Meeting the Warriors in Liverpool


Last Friday saw us on the train to Liverpool to see the World Museum exhibition of ‘China’s First Emperor and the Terracotta Warriors’. I have heard that the reason the exhibition came to Liverpool this year rather than any other UK city, was that there are many Liverpool FC fans in China (known as ‘The Other Red Army) who campaigned for it. Liverpool has a very longstanding Chinese community, older than that in San Francisco. The warriors were discovered quite by chance in 1974. It estimated that there are around 8,000 figures and horses in total but only 2,000 have been excavated so far. We were seeing a very small sample of those. There were a number of displays of ancient Chinese history and the rise of the Qin dynasty. The Chinese Empire was bigger than the later Roman Empire. The tomb complex was huge, larger than the Valley of the Kings in Egypt. In addition to the warrior figures, there were horses and chariots, helmets, armour, weapons and items needed in the afterlife.

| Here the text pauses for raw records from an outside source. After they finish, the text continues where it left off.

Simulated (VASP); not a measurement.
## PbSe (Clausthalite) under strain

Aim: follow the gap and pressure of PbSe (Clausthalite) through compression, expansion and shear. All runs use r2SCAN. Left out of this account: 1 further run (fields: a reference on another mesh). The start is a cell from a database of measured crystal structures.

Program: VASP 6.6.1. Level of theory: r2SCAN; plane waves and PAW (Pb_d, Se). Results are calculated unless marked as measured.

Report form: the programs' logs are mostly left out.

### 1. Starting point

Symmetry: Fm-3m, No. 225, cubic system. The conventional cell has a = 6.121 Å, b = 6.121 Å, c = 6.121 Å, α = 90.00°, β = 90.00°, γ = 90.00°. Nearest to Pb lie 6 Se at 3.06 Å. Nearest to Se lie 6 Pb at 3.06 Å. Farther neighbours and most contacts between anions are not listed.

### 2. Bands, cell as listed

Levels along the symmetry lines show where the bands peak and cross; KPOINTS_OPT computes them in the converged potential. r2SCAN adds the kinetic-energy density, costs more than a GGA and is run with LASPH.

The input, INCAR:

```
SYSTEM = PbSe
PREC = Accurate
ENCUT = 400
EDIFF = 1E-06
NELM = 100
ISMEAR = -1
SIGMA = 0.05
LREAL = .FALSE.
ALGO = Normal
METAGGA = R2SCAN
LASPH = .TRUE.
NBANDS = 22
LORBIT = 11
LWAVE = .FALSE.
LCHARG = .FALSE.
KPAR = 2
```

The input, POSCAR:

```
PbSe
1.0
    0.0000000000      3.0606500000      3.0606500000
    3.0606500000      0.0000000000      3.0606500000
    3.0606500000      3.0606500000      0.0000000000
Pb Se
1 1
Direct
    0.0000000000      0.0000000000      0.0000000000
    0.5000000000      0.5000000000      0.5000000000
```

Other displays focussed on the Han Dynasty, the Silk Road and items which probably found their way to China via that route.

The warriors were perhaps the most striking items on display.



A lighting display of how the tomb might have looked in it’s setting:

We left the exhibition via a walkway with Chinese lanterns suspended above it.

Outside the sun was out, buskers were playing in the street and the city centre was busy. A group of people including the Merseyside Chief Constable, were abseiling down wires suspended from the Radio City Tower. Unfortunately they had just landed so I could not get a photograph of them. On the train back to Crewe, a guy was having a dispute with the train manager about the price of his ticket for the short journey to Liverpool South Parkway station. We began to wonder if the matter would be resolved before we got to his station but it was. The Terracotta Warriors exhibition continues until October so there is still plenty of time to see it.